WASHINGTON » As the government shutdown dragged on, Sen. Susan Collins of Maine was spending another weekend on Capitol Hill, staring at C-SPAN on her Senate office television as one colleague after another came to the floor to rail about the shuttered government.

Frustrated with the lack of progress, Collins, a Republican, two Saturdays ago quickly zipped out a three-point plan that she thought both parties could live with, marched to the Senate floor and dared her colleagues to come up with something better. A few days later, two other Republican female senators eagerly signed on – Lisa Murkowski of Alaska, who overcame the Tea Party to win re-election in 2010, and Kelly Ayotte of New Hampshire, who benefited from the Tea Party wave.

Together the three women started a bipartisan group whose negotiating framework formed the centerpiece of a tentative Senate deal nearing completion Monday to reopen the federal government and avert a disastrous default.

"Before I went to the Senate floor, no one was presenting any way out," Collins said. "I think what our group did was pave the way, and I’m really happy about that."

In a Senate still dominated by men, women on both sides of the partisan divide proved to be the driving forces that shaped a negotiated settlement. The three Republican women put aside threats from the right to advance the interests of their shutdown-weary states and asserted their own political independence.

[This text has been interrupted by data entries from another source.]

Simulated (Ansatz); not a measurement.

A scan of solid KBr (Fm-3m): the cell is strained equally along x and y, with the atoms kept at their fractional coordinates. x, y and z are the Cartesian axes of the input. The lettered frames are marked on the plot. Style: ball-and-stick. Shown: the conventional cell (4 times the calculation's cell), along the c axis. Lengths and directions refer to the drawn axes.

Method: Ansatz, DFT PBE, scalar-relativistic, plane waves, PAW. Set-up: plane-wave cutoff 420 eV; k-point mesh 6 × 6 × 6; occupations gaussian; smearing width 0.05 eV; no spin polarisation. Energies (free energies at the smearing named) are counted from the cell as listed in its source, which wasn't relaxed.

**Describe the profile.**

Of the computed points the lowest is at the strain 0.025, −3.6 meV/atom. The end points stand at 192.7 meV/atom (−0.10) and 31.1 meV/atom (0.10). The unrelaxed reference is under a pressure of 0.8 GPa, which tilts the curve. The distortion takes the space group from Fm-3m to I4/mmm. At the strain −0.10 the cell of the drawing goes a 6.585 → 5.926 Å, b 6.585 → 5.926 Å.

"I probably will have retribution in my state," Murkowski said. "That’s fine. That doesn’t bother me at all. If there is backlash, hey, that’s what goes on in D.C., but in the meantime there is a government that is shut down. There are people who are really hurting."

Two powerful women on the Democratic side of the aisle — Sens. Barbara A. Mikulski of Maryland and Patty Murray of Washington — took a hard line and pressed their Republican counterparts to temper their demands, but they also offered crucial points of compromise.

Together, the five senators starkly showed off the increasing power of women — even those who are not on the relevant committees — as their numbers grow in the upper chamber. Of the 13 senators on a bipartisan committee who worked on the deal framework, about half were women, even though women make up only 20 percent of the Senate. Sen. John McCain of Arizona joked at several points in their meetings, "The women are taking over."

Sen. Joe Manchin III, Collins’ first Democratic collaborator, said: "That gender mix was great. It helped tremendously." He added: "Would it have worked as well if it had been 12 women or 12 men? I can’t say for sure, but it worked pretty well with what we had."

The women are hardly in lock step politically. But their practice of meeting regularly and working on smaller bills together, even in a highly polarized Congress, set the stage for more significant legislation. Ayotte and Sen. Jeanne Shaheen, D-N.H., hosted an informal get-together for women in the Senate on Oct. 7.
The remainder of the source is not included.